Cuba and the US: Necessary Mirrors
In November 1898, white men in Wilmington, North Carolina, overturned the election of Black officials to local government, sparking a riot that led to the burning of the city’s Black business district and the murder of at least 60 Black people. At the very same time, congressmen in the United States were debating how to treat the Indigenous, Black, and mestizo citizens of their new Caribbean possessions following the Spanish American War: Cuba and Puerto Rico. In order to prove their ability to govern themselves—that is, in order to placate the US government—the light-skinned leaders of Cuba’s independence movement pushed aside some of the island’s Black citizens’ ideas about racial democracy and equality.
Thus, 1898 was like so many other moments in US and Cuban history: then, as now, it was impossible to fully understand the history of one nation without the other.
“We share the same blood,” Barack Obama told Cubans, when he visited Cuba in March 2016—the first US president in almost 100 years to do so. “We both live in a new world, colonized by Europeans. Cuba, like the United States, was built in part by slaves brought here from Africa. Like the United States, the Cuban people can trace their heritage to both slaves and slave-owners.”
The story of Obama’s speech is told by Ada Ferrer in the final pages of her new book, Cuba: An American History. For Ferrer, Obama’s visit to Cuba and his remarks there were a perfect example of a dynamic she describes throughout the book: Cuba and the United States hold up a mirror to one another. The history of the two countries has been intertwined. Cubans and Americans see themselves through each other’s eyes.
Looking into this mirror, Ferrer explained in a recent webinar about her book, allows us to see history “askew.” In other words, it has the effect of challenging the familiar stories Cubans and US Americans believe about their countries, enabling them to see the familiar from new angles. Obama’s speech, and the mirror that Ferrer writes of, underscore the profound connection between nations that, for the past few decades, have seen themselves, and have been seen by others, as antagonists.

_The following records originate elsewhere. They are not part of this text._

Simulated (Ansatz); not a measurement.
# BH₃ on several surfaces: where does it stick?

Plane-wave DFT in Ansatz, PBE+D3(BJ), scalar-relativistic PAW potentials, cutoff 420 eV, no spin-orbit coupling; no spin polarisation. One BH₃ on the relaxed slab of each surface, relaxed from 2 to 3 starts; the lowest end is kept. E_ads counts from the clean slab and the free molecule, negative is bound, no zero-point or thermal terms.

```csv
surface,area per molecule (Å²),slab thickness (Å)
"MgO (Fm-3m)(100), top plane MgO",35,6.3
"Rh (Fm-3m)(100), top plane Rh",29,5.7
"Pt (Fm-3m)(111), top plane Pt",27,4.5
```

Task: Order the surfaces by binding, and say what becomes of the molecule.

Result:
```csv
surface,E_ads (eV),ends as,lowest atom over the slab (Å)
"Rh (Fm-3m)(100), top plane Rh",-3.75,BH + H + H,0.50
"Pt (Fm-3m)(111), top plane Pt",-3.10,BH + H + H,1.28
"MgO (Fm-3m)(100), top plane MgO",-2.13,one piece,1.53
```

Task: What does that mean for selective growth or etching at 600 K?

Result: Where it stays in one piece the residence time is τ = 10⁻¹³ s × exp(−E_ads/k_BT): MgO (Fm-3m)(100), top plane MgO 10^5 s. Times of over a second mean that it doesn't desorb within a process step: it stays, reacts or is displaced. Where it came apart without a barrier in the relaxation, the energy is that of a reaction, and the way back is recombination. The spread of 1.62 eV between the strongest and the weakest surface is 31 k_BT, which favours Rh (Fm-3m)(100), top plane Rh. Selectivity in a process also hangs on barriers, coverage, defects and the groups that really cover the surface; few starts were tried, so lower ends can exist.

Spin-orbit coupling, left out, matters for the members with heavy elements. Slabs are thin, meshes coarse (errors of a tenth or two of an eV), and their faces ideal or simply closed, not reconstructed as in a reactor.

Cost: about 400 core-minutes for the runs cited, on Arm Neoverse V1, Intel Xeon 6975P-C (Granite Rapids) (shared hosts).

To see history askew is likewise the goal of Nikole Hannah-Jones in The 1619 Project: A New Origin Story. Understanding the pivotal—indeed, central—role that African enslavement has played in the making of the United States necessarily transforms how we regard the treasured myths of our country’s founding in 1776.
Unlike Ferrer, Hannah-Jones doesn’t explicitly use the metaphor of the mirror; still, I suspect she would like it. In her preface to The 1619 Project, she suggests that the experiences of Black people have always been a kind of mirror the United States could hold up to itself, so as to reveal a much less perfect union. Non-Black citizens of this country might not like what they saw if they were able to look at the United States through the eyes of Black Americans.
Black people, Hannah-Jones writes, “are the stark reminders of some of [the United States’s] most damning truths.” One of these truths is that “eight in ten Black people would not be in the United States were it not for the institution of slavery in a society founded on ideals of freedom.” US Americans try to hide histories of slavery because it “shames us.” When Black people have used the rhetoric of freedom and rights that appears in the founding documents of the United States, it has been, at least in part, “to reveal this nation’s grave hypocrisies.”
If nations and their peoples hold up mirrors to one another, so, too, do Cuba and The 1619 Project. More to the point, Cuba offers yet another reflection of just how important The 1619 Project is; specifically, by demonstrating the centrality of slavery in the evolution of the Americas. In Cuba, too, the enslavement of Africans made possible the wealth of European empires; it fired the desires of US Americans to annex Cuba and maintain plantation slavery on the island, when they worried this institution would be abolished in their own country; and it animated independence movements against Spain in the 19th century. The afterlife of slavery is an urgent debate in Cuba today, just as it is in the United States.
And yet, Cuba also reflects how much more The 1619 Project could have been, and should have been. This is especially true if we’re to take seriously the book’s central historical claim: that we should view 1619 as a new origin story for the United States—an origin story that acknowledges the role slavery has played in the making of everything since that date. While Obama connected Cuba and the United States through their shared history of colonization and slavery, Hannah-Jones—judging by what she writes in this book—isn’t concerned with such ties.